Deliveroo

Food courier uses MBTI type to help teams work better

A food courier company staffed by youthful, ambitious employees recognizes that the composition of its teams changes quickly. People come and go, and work different shifts too. How can the company help the office staff in its Amsterdam office work efficiently while undergoing frequent changes?

Deliveroo case study

The Dutch office of Deliveroo is characterized as young, fast-growing and dynamic. It’s an organization where many ambitious young professionals work. On average, the employees are 27–28 years old and the composition of the teams often changes.

“In our on-the-go culture, we noticed that we needed to do something about development within the teams,” said Merel Soree, HR Business Partner at Deliveroo. “We wanted more awareness around the question of, ‘Who do I now work with all day? What’s going on in their lives? How can we work better together?

Kirsten Hexspoor, owner of Hexspoor Training & Coaching and Associate Trainer/Consultant at The Myers-Briggs Company, developed an MBTI-based personal and team development program for employees at the head office in Amsterdam.

The program aimed to give people more self-awareness and to help them better understand colleagues so that collaboration is optimized in rapidly changing teams.

The participants first worked on themselves. With MBTI Step I, participants gained insight into their preferences, personal style and development needs. They discovered which of the 16 MBTI types they recognized in themselves the most, and they got the chance to share this with their team.

Then they examined team type and team interactions. For this, Hexspoor used the MBTI Step II questionnaire to deliver a more in-depth MBTI workshop.

“People who had doubts about their MBTI type found Step II particularly enlightening,” says Hexspoor. “The extra facets gave them more insight into what they recognized in themselves earlier. In this workshop we looked in more detail at the individual dynamics within personality types: How does my MBTI type express itself to me? What is ‘natural’ and what has been learned or influenced by environmental factors?”

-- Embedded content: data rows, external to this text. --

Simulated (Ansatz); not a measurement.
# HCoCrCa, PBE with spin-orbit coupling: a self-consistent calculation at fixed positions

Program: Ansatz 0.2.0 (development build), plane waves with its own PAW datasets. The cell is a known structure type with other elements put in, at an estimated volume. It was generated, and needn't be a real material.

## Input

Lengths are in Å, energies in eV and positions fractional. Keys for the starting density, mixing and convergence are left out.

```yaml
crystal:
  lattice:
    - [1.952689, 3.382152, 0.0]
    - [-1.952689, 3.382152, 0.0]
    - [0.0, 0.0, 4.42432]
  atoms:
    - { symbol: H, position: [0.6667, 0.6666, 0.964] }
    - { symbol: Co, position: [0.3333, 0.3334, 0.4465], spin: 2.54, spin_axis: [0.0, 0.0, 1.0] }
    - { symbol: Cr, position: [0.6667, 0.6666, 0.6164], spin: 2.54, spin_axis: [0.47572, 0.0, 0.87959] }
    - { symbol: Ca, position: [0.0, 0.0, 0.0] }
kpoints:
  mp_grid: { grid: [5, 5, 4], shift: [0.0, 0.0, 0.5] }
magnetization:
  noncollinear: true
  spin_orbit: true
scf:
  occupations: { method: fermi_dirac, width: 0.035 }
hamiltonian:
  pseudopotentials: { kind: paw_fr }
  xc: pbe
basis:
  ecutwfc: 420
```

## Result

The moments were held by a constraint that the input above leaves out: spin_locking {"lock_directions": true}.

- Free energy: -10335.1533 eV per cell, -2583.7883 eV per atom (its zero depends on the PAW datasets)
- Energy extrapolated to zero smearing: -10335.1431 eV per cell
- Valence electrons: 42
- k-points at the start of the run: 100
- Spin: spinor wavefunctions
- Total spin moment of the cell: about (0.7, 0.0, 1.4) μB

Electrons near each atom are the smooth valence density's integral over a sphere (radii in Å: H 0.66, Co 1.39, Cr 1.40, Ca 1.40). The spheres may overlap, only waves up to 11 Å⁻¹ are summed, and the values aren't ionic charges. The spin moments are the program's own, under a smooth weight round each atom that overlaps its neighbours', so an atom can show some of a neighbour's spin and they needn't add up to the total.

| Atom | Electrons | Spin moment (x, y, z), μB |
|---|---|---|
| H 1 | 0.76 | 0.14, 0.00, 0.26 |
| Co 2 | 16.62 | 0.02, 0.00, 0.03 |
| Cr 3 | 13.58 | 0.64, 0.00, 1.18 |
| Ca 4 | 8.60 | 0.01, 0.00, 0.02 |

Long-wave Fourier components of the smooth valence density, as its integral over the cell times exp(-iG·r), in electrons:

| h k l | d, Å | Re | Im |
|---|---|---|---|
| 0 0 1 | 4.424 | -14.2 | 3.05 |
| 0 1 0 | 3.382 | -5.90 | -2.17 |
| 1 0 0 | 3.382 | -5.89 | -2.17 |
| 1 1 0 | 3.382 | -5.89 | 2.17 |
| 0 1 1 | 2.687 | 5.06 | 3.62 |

For the team, we again looked at the team distribution on the facets and how people can build a bridge to each other. During the Step II team session, Hexspoor worked at Deliveroo with buddy pairs. She let the participants coach each other, based on their personal MBTI Step II report

This worked very well, giving participants insights into each other and the opportunity to help each other in personal development: “Is that your blind spot? But that is my strength! I’m going to help you with that.”

Finally, Hexspoor linked the Step II results to a topic that is currently ‘live’ for each team – for example, communication, conflict management, change management or decision making.

The MBTI sessions have been very positively received by the staff at Deliveroo.

“The biggest conclusion is that people suddenly understand what people are like and how they really are, and that was definitely not always the case before,” said Pleuni de Zeeuw, Head of Rider Experience at Deliveroo. “There were very clear opinions on the lines of ‘I don’t like this’ or ‘this doesn’t work’. There is now much more understanding for colleagues who see things differently.”

The Sensing–Intuition exercise was an eye-opener and caused a change of mind within de Zeeuw’s team. People are now much more aware that they can adjust behavior to work better together. It’s a layer of self-awareness that they really felt with the MBTI tool.

“For example, one team member has adjusted the way he pitches an idea,” said de Zeeuw. “Previously, he didn’t really get to know his creative, conceptual thinking colleagues, because he got bogged down in the specific details. Now he stands up and pitches his ideas in a very enthusiastic way. You can see that it worked. His colleagues were much more interested than usual and started asking him questions. That was super cool to see.”

One of the other results is that people are changing and adapting their work environment. For example, quiet spots have recently been created. “We actually outgrew our building on Keizersgracht,” says Soree. “Many people with an Extraversion preference working in small spaces has an impact on people with an Introversion preference.”

Soree and de Zeeuw have the ambition to make the MBTI framework a common language within Deliveroo.

“I think it would be cool if we applied it even more in the business,” said Soree. “For example, I see a lot of added value when people of different types go on customer calls with each other so that they can complement each other.”

The MBTI framework is already very much alive in de Zeeuw’s team. The type table hangs on the door with all the names in it. Each month, during a joint meeting, a team member discusses a work situation based on his/her MBTI preferences and then addresses questions such as: “What could someone do to help you? What should they not do?”

“As a result, at Deliveroo’s people are much more aware of their strengths and pitfalls,” de Zeeuw adds, “and team collaboration has become much better. MBTI is a real success for our organization.”

The biggest conclusion is that people suddenly understand how people are and what they are really like, and that was definitely not always the case before.